Halloween originated around 2,000 years ago to the Celtic festival of Samhain. The Celts celebrated the New Year on November 1st where they would light bonfires and wear costumes to ward off evil spirits.

October 31st was considered to mark the official last day of summer and the beginning of winter. The Celts believed that on this night, the line between the spiritual and physical realm become blurred, which gives spirits an opportunity to walk the earth. The Celtic priests would light giant sacred bonfires and attempt to tell other's fortunes, as they believed the ghosts would make predicting the future possible. In addition to the celebration of the New Year, the winter season was often associated with famine or human death. After the Samhain celebration was complete, the priests would relight the fires to keep everyone warm.

The Halloween tradition began in Ireland and northern France and was kept limited due to the belief system at the time. As different European ethnic groups came to America, the Americans began to celebrate their own version of Samhain in ways that included storytelling, future telling, singing, and dancing. By the mid-nineteenth century, Halloween celebrations were more common in America but not yet celebrated across the country. When the Irish Potato Famine struck, the immigrants that migrated to America helped popularize the Halloween celebration.

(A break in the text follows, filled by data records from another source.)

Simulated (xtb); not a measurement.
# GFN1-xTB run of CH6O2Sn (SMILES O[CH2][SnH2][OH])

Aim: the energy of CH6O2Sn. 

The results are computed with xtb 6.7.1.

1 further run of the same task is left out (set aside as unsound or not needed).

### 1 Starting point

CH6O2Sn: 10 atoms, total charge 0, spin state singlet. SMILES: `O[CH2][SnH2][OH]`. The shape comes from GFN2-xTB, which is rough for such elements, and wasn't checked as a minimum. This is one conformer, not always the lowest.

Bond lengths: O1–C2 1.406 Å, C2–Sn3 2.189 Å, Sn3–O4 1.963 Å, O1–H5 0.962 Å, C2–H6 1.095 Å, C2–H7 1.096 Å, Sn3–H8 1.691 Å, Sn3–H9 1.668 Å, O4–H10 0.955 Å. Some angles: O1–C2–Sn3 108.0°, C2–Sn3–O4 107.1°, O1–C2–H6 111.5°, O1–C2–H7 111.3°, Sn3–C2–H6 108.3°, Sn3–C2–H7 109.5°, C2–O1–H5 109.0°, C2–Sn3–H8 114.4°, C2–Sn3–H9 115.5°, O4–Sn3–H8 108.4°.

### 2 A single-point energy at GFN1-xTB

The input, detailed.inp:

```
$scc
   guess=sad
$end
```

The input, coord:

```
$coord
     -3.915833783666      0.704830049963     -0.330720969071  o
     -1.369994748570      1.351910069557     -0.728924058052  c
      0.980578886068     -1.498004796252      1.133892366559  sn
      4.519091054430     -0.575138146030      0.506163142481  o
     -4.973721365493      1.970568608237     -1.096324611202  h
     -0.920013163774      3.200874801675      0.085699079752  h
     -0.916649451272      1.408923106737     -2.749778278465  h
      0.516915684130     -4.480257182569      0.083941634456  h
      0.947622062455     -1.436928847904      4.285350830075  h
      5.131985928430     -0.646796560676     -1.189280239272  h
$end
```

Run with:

As the celebration of Halloween became more popular, more people thought that they would be able to tell the future by performing various actions like witchcraft. However, there was a move in America where they wanted to make the Halloween celebration more neighborly instead of frightful, so they discouraged the grotesque and unpleasant side of Halloween. Halloween parties were the most common way to celebrate and they focused on games, costumes, and seasonal food. By the mid-twentieth century, Halloween lost most of its superstition and religious background. The different belief systems and interpretations of a Halloween celebration is likely the reason why there is such a variety in the Halloween spook factor.

People began trick-or-treating by deciding to take the tradition of dressing in costume but instead of warding off evil spirits, they went from door to door asking for money or food. In the mid-twentieth century, America realized that buying candy was a relatively cheap way of celebrating a holiday with the entire community. This was the beginning of today's Halloween tradition that has only grown ever since.